That’s because it will be extremely difficult — if not impossible — to maintain these gains without certain foundational elements of the current health reform law, such as the individual mandate, according to Jonathan Gruber, PhD, an MIT economist who worked as a consultant to the Obama administration during the creation of the ACA.
“You don’t like the mandate? That’s cool,” said Dr. Gruber, according The Boston Globe. “How are we going to [subsidize the sick?] What’s your answer for that? Current alternative plans have no answer for that.”
Here are three thoughts from Dr. Gruber on the GOP’s ACA repeal and replace efforts, according to The Boston Globe.
1. Dr. Gruber and other healthcare experts who spoke at a forum at the Harvard Kennedy School on Monday said an ACA replacement plan will take a minimum of several months to go through Congress and years to fully implement, according to the report.
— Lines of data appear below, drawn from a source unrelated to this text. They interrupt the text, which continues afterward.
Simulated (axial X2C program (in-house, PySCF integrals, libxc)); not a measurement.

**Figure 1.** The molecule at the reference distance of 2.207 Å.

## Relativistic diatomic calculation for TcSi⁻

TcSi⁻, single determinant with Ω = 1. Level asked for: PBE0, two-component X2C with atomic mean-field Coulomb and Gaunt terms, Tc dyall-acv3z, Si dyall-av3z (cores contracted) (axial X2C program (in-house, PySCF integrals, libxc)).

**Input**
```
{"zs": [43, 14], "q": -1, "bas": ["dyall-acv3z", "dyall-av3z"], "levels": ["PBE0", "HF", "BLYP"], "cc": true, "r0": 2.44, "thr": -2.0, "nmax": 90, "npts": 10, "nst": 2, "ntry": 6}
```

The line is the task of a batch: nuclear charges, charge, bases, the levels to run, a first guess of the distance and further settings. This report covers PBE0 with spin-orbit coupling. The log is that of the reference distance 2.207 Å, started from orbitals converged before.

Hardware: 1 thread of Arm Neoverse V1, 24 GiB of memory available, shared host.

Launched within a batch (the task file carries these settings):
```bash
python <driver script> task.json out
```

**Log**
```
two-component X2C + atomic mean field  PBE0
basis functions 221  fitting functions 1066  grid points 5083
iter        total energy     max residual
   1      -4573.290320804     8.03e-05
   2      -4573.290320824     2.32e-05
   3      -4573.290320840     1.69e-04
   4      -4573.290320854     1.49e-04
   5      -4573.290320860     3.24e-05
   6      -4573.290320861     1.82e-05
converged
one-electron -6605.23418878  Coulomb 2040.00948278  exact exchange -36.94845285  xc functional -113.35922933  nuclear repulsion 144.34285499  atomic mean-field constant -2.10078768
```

2. He said health insurance could be expanded to the newly insured under the ACA without the individual mandate if there was a reinsurance program that paid insurers for covering the nation’s sickest. “That could work, if you spend enough money,” said Dr. Gruber, according to the report, “But we’re going to have to increase the deficit to do that.”
3. While some argue that health savings accounts could help low-income families afford health insurance, Dr. Gruber disagrees because he said the poor don’t have much money to set aside for them.